Preowned private jet dealers see 'healthier, more orderly' market

Bonus depreciation, OEM backlogs for new private jet deliveries and rationalized pricing are driving used business aircraft sales.

By Doug Gollan, 7 hours ago

The International Aircraft Dealers Association says Q3 has brought the preowned private jet market to “a healthier, more orderly” place “with normalized with normalized inventory levels, rationalized pricing, and demand underpinned by resilient corporate travel and wealth creation in North America, the Middle East, and parts of Asia.”

Executive Director Lou Seno said, “The 2025 market is both disciplined and resilient.”

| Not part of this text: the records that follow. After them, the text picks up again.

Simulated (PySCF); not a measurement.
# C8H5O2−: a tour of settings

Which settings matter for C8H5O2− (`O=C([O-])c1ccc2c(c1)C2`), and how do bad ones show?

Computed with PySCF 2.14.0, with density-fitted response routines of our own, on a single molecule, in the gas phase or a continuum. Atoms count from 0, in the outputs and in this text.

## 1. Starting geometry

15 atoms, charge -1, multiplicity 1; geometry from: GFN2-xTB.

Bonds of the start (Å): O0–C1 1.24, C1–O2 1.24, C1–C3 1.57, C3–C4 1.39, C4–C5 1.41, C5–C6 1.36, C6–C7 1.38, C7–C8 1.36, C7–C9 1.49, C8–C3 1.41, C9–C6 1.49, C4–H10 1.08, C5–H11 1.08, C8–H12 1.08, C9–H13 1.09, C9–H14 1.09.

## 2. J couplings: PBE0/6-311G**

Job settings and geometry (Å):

He added, “Buyers and sellers are operating in a more balanced environment, but timing, asset readiness, and proactive planning remain decisive factors. IADA-Accredited Dealers can give stakeholders a more detailed and nuanced snapshot of the details needed to make well-informed buying and selling decisions across a complex global landscape.”

Members of the trade group account for around 50% of all worldwide used private jet transactions.

The group cited several factors for its optimistic view.

It cited a report by member Jetcraft projecting 11,202 pre-owned sales over five years, totaling approximately $73.9 billion, driven by large-cabin private jets.

The return of 100% bonus depreciation in the U.S. “is accelerating demand for both new and pre-owned aircraft, particularly heading into year-end.”

The U.S.–EU agreement in July preserved tariff-free trade for aircraft, engines, and parts, ensuring stability across the trans-Atlantic market.

The group also pointed to the new private jet market:

‘On the new aircraft side, which shapes pre-owned dynamics via trade-ins and fleet refresh, OEM order books remain strong, even as the cadence of deliveries is gated by parts availability and labor bottlenecks that continue to ripple through aerospace supply chains. Equity research and industry updates through mid-2025 continue to flag supply-chain friction and labor constraints as ongoing headwinds, even as business aviation’s fundamentals improve conditions that indirectly support residual values for in-service aircraft when new-delivery slots are pushed further out.’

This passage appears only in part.